This weekend’s Barrons has an excellent interview with Jeff Gundlach of DoubleLine. I’ve spent quite a bit of time discussing Gundlach and his performance, because quite frankly, there is no one better in the bond space than Gundlach. His performance over the entirety of his career is simply incredible.
As the article cites, Gundlach’s outlook for bonds is likely the most credible, however, I was floored by his comment that the S&P 500 is going to 500. Gundlach may not be an equity guru, but he’s no lightweight when it comes to understanding the macroeconomy (via Barrons):
Gundlach rarely is shy about offering his opinion on markets. Like most bond honchos, including Gross, a member of the Barron’s Roundtable, he seldom likes stocks, which are, after all, bonds’ primary rival for investment dollars. “Though I rarely go public with specifics on stocks, I think the Standard & Poor’s 500, which is now over 1300, will hit 500 in the next couple of years,” he says. “I usually couch my belief by saying merely that 2011 will be a tough year for equities.”

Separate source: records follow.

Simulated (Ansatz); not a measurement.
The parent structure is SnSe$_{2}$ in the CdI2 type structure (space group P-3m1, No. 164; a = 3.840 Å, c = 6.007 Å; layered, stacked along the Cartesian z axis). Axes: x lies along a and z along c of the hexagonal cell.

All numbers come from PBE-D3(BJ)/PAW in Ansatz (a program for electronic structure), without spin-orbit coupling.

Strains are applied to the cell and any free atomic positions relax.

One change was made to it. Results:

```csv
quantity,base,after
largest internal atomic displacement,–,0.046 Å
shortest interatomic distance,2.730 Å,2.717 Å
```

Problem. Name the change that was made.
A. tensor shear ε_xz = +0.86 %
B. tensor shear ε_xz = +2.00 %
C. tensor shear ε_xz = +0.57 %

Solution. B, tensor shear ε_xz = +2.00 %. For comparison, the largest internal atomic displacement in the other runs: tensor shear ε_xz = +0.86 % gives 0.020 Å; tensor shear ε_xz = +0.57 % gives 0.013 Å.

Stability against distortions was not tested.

Nor has he made a secret of his bearish views on the U.S. economy and the seemingly inexorable rise in government debt. But he sees little chance in the near term of a surge in inflation that would send Treasury-bond yields soaring. A jump in the yield on 10-year bonds to a range of 4% to 4.5% from a current 3.6% would cause economic growth to short-circuit, he says.
By the same token, a renewed slowdown in the economy would drive 10-year bond yields sharply lower, but not below 3%, unless a banking panic similar to last year’s euro-zone crisis ensues. As for the U.S. housing market, Gundlach expects home prices to fall by another 10% to 15%.